Phone Scams: Increasing Numbers, Wider Scope

A few weeks ago my colleague Stephen Cobb (knowing my interest in research related to fraud and scams, including phone scams) drew my attention to a section in the *Consumer Sentinel Network Data Book for January-December 2014 that pointed to a rise in the percentage of fraud complaints about phone scam calls over the period 2012 to 2014. The data concerning ‘Fraud Complaints by Company’s Method of Contacting Consumers’ indicate that the percentage of phone scam complaints rose from 34% in 2012 to 54% in 2014, whereas the percentage of complaints about scam emails dropped from 37% in 2012 to 23% in 2014.

Interestingly, complaints about scams initiated via ‘Internet – Web Sites\Others’ rose from 12% to 15% in 2013 and dropped again to 11% in 2014. Maybe three years isn’t long enough to draw too many conclusions, and in any case the percentage of people who actually report the initial method of contact has dropped over the same period from 55% to 46%. However, one possibility is that the decline in email-related complaints represent at least two factors:

  • A continuing rise in awareness that email is an unsafe channel of communication with a high percentage of maliciously intended traffic.
  • A reflection of the gradual long-term shift from direct malicious content in email to content linked and redirected from a variety of sources (email and other messaging services, social media, DNS hijacking, legitimate but compromised sites, and so on).

The spike and subsequent drop in web-related fraud reports is harder to explain, so I won’t even try. 🙂 But it does seem that phone fraud is getting more attention, and if the higher volume of reports really does reflect a rise in activity – and I have no reason to believe that it doesn’t – maybe that’s because it’s often harder to ascertain the legitimacy of a caller’s phone number (if available at all) than it is the legitimacy of an email. Admittedly, interpreting email headers isn’t always easy, but at least they’re there. Tracing the real source of a phone scam call is something most potential victims are not resourced for, however. And even tech support scams, part-based on trying to get remote access to the victims’ PC, don’t always offer easy attribution to the scammer’s point of origin.

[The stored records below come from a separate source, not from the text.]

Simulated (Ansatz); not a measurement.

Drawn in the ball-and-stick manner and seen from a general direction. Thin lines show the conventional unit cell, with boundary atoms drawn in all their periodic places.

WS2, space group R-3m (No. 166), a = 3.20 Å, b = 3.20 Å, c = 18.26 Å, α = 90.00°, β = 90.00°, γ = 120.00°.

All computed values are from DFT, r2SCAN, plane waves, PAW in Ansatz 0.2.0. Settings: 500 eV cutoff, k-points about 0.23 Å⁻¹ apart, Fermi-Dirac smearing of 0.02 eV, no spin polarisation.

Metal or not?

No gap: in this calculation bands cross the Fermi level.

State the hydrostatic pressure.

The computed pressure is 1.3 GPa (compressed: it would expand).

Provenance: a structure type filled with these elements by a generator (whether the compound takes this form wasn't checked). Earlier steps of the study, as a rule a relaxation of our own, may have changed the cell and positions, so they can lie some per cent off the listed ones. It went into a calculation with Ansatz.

Still, in view of these figures, it doesn’t come as a surprise that a report by Pindrop Security – *The State of Phone Fraud 2014-2015: a Global, Cross-Industry Threat – indicates that ‘more than 86.2 million calls per month in the US are phone scams’. The focus of the report is actually far wider than the direct attacks on individual consumers that the Consumer Sentinel Network data are drawn from, stating that ‘Across financial and retail institutions, 1 in every 2,200 calls is fraud, an increase of more than 30 percent since 2013’ and considering attacks on banks, brokerages, card issuers and retailers. In fact, there isn’t such a clear line between consumer attacks and attackers on these organizations, since stolen credit cards and credit card numbers are very common accessories to an attack on a provider. However – to take an example cited by Pindrop – chargeback fraud takes place when a scammer places an order with a stolen credit card. While the card owner should normally receive a refund from the card issuer if the loss of the card has been reported and the fraudulent charge disputed, the retailer or e-retailer may already have despatched goods for which it will receive no payment.

However, consumer scams are by no means ignored. Pindrop reckons that the top 25 consumer-oriented scams between them account for more than 36 million scams per month in the US, out of a total of 86.2 million. Frequent readers of this blog will probably not be surprised to hear that eight million of these calls are estimated to be tech support scams, while payday loans are close behind at nearly seven million. Among the other top-listed scams are IRS scams, auto insurance scams, home security system scams, and student loan scams. While IRS scam calls are well behind tech support scams at around a million a month, that figure does represent a significant increase in highly profitable scam calls over the last two years, including a particularly effective scam where the callers impersonate IRS agents over the phone and threaten arrest for tax evasion if payment isn’t made immediately.

Pindrop observes that ‘phone fraud rates are essentially the same in all major economically developed countries, especially the U.S. and U.K.’ I won’t try to summarize the whole paper, but it does make some interesting points about the impact of technology in terms of spoofing and VoIP, and the growing use of cell phones.

However, it’s worth noting that there isn’t necessarily an exact correlation between types of scam reported in the US and here in the UK. For instance, various types of UK-targeted Payment Protection Insurance (PPI) scam like these and these may share some characteristics with scams seen in the US, but don’t – as far as I know – have a precise equivalent. Similarly, some UK student loan scams may be significantly different to those commonly reported in the US. And though I still get the occasional tech support scam call here in the UK, the volume of such calls seems to have declined dramatically in recent years.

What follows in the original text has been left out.